In the house of joy

joy
Photo by Peter

Jon Rappoport – In the house of joy, winter fades away not only because of hope, or dreams, or the determination to follow a new path, but because for a hundred thousand years people have been, through gesture and word, transmitting to one another the idea that joy exists.

No matter what the present moment suggests—any present moment—that idea has been passed from hand to hand and mind to mind.

The odds don’t matter, the “score” doesn’t matter, the conditions don’t matter; the idea lives.

If this doesn’t say something about the human race, nothing does.

Problems, mistakes, tragedies…and still the idea is never eliminated.

There is more than the transmission—there is the invention. Joy is invented and reinvented time and time again—as if it were a secret that must be maintained. And so it is.

As children, we found it every spring. The winter was devastating. It wiped out all life. It froze life. How could anything come back? Impossible. But, just as now, outside my window, spring always made a return, unstoppable—sometimes it came back in the space of a few days, and we couldn’t see it happening until it had happened. Spring waited until you and everyone else weren’t looking, and then it broke through. Spring knows how to play a game.

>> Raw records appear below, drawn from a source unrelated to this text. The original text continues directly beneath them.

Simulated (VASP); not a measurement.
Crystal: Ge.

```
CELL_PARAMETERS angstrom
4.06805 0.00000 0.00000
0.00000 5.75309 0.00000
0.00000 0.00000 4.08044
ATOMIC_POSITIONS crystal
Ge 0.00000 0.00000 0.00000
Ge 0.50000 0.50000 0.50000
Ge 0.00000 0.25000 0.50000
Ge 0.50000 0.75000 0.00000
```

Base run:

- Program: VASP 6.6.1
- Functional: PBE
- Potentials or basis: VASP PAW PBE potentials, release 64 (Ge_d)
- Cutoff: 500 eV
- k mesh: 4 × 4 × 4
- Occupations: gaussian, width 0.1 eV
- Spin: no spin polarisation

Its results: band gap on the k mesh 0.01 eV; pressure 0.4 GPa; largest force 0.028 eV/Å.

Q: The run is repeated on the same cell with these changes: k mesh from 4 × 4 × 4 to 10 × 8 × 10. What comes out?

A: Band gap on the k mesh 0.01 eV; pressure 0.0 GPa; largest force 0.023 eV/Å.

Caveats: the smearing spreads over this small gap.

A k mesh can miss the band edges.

For some reason, trees don’t seem to care about newspapers or television news. They’re on their own timetable. They set their own pace. How many branches on all the trees in the world are there? They all know what to do and when. They don’t have to wonder or plan or consider. It’s time for leaves, for green. Now.

Here they come.

When we feel joy as we’re in the middle of green, we could conceal it and bury it and go off in a dozen directions, but we never do. Not entirely. We stand on a road or a street or a field and when we meet another person, we make some gesture with our hands or we say a few words and we both look out and see the trees and we know.

We’re in the house of joy. We’re there. It’s not hard to understand.

We’re in a kind of game, and we have a new chance of winning. In this game, no one is ordered or destined to lose. Isn’t it strange?

In these moments, we don’t have to have an ironclad plan. All we have to do is stand and look.

Tickets weren’t printed. There isn’t a box office.

And then, yes, there are the hopes and dreams and the determination to take a new path, but for this short space of time, we’re looking at the house of joy.